I wrote a couple of posts over at Babalu about the publicity offensive that we are seeing against the embargo. Robert, a fellow Babalusian and also the blogger behind 26th Parallel, wrote a post that brings our attention to a column in The Miami Herald which I think articulates, better than I ever could, the reason why the preserving the embargo is imperative. Some excerpts:
I could note many failed American measures against Castro's regime since the very beginning, back in 1959, when the destruction of the so called ''Cuban Revolution'' was, or at least must have been, a top priority in the political agenda of this country.
Despite those failures, the United States approached the Cuban phenomenon as a kind of illegal entity that, by deceit and force, had submitted a whole nation, trampling on the rights and freedoms of its people. The demonization of Castroism was and has been in my opinion -- and in that of most of my fellow Cuban exiles -- the right response of the American government to that challenge; and the embargo, extended for more than four decades, its coherent implementation.
In other words, the U.S. embargo -- imposed at the onset as a simple punishment for the expropriation of American properties -- acquired along the years the character of a total and comprehensive moral sanction against a totalitarian regime that violated the human rights of all its citizens, and whose mere existence was a crime. That kind of global response, unique in the world with regard to Cuba (it doesn't matter how ineffectual it has been in producing significant changes in that country) has been useful to articulate in its essence a fundamental principle: the lack of legitimacy of Castro's regime, duly proportional to the lack of human rights and freedoms of the Cuban people.

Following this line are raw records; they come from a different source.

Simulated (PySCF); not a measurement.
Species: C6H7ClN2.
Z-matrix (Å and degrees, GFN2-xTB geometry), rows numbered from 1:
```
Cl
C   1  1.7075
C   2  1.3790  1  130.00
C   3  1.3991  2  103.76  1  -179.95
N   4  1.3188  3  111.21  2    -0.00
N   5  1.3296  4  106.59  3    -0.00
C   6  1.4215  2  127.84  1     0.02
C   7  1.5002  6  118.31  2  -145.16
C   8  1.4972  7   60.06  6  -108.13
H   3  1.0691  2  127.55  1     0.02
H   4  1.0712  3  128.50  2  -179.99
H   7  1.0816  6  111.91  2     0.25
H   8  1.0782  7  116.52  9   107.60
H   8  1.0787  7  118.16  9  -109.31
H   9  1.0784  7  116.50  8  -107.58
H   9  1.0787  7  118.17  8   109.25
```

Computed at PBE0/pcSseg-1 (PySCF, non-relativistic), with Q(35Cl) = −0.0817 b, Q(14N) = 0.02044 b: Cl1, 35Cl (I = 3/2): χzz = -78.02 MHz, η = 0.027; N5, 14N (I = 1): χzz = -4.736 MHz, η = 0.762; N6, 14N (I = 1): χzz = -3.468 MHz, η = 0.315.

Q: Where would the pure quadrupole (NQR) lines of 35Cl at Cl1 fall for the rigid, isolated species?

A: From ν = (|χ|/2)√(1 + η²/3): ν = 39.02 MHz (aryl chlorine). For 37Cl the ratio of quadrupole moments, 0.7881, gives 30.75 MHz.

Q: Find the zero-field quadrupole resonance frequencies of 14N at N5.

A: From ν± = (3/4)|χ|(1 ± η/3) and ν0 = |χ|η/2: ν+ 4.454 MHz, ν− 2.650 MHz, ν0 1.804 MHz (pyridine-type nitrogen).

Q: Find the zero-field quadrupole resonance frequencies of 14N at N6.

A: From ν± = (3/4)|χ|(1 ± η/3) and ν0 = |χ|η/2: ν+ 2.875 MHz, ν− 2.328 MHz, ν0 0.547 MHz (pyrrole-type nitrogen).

Confronting a gross violator of human rights, as the Cuban dictatorship, with timid diplomatic approaches is a doomed enterprise. A more proper response -- as has been in my opinion the U.S. embargo, despite its gaps -- is one that underscores the illegitimacy of that regime.
Powerless as we are right now to directly promote real changes in our beloved homeland, we Cuban exiles discover that our relevant duty is to help preserve in the international arena, particularly on the American stage, the precarious status quo of Castro's regime (or his brother's) -- its instability derived from its lack of legitimacy -- as a foundation upon which to build its permanent removal. For those of us who have been waiting decades for that end, nothing else is advisable and acceptable. We just want our country back.